Lowering the cost of offshore wind turbines
Results of a new research project has shown how offshore wind turbine foundations can be designed in a smarter way to reduce production costs, that will ultimately make the alternative power source cheaper. The Ørsted-led PISA research project has now been rewarded with the Fleming award from the British Geotechnical Association.
PISA (Pile Soil Analysis) is a research project on the design of monopile foundations for offshore wind turbines. The main conclusion from the PISA project is that pile foundations don't need to be as long as previously assumed in order to withstand the huge wind forces the turbine's rotor blades are exposed to. It’s important new knowledge, because shorter foundations make it cheaper to install offshore wind turbines, which means that the PISA project could impact the future price of green power.
Senior Manager at Ørsted's R&D Project Management, Jesper Skov Gretlund, PISA commented: “The method is already becoming popular in offshore design. It’s one of the many initiatives that are helping to realise our ambition of making green energy cheaper than energy from fossil sources.”
The project's Technical Manager, Miguel Pacheco Andrade, from Ørsted, added: “Being recognised at the highest academic level is a great honour. PISA is an example of what you can achieve when the best researchers get together with leading industrial players and take a targeted approach to challenging existing assumptions.”

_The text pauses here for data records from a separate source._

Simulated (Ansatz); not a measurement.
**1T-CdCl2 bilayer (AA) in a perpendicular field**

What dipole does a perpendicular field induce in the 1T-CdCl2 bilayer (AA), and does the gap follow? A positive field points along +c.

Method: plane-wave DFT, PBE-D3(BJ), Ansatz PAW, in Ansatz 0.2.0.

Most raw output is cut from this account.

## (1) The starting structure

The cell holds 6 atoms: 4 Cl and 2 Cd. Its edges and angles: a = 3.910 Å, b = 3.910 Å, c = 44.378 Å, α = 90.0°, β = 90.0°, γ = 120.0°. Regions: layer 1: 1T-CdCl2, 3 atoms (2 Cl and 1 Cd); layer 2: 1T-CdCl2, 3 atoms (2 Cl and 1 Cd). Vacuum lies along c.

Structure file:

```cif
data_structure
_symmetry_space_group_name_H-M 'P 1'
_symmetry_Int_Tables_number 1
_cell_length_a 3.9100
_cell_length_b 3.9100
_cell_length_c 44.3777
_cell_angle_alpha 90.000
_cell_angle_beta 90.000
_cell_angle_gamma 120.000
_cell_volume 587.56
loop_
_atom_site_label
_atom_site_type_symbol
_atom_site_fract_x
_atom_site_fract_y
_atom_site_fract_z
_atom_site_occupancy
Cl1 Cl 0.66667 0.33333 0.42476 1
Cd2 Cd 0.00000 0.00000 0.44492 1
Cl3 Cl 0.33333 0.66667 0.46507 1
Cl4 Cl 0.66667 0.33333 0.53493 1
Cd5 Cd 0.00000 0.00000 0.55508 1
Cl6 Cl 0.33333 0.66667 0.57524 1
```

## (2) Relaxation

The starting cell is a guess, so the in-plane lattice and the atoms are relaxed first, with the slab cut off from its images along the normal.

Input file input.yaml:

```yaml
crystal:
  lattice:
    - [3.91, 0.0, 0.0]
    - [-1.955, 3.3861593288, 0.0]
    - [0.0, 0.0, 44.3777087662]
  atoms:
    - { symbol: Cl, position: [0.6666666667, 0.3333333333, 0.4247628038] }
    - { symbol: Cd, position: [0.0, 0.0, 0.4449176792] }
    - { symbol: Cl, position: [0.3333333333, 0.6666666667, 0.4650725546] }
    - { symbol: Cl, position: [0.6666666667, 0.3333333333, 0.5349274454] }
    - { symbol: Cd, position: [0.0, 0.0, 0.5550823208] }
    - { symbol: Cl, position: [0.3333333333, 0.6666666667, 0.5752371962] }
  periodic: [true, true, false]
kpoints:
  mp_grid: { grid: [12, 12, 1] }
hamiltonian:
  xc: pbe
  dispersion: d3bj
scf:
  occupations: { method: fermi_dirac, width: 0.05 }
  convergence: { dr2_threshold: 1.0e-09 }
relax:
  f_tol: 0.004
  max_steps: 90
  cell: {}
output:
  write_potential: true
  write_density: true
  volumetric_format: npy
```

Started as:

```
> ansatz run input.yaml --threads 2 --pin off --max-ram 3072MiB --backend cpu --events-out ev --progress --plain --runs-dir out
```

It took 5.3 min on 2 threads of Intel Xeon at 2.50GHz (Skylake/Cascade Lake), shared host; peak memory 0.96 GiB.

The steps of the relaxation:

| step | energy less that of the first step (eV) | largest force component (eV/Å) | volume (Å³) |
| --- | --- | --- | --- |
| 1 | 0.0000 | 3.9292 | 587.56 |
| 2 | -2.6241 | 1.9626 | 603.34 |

The new monopile design is the result of a collaboration between eleven industry partners as well as the University of Oxford, Imperial College London and University College Dublin. The 11 partners are Ørsted, SSE, Statoil, RWE, Statkraft, Iberdrola, Vattenfall, Alstom, Van Oord, EDF and Eon.
The collaboration was organised and operated under Carbon Trust Offshore Wind Accelerator which has specialised in cross-industry collaboration within offshore wind power.
The previous design methodology originated from the American oil and gas industry and was developed in the 1970s and 1980s. A new design methodology was developed in two stages. First, the academic work group, led by Oxford University and including Imperial College London and University College Dublin, developed the new model. Subsequently, the new model was tested by the Ørsted-led team of industry players at two sites (Cowden, England, and Dunkirk, France) to assess and validate the new design method.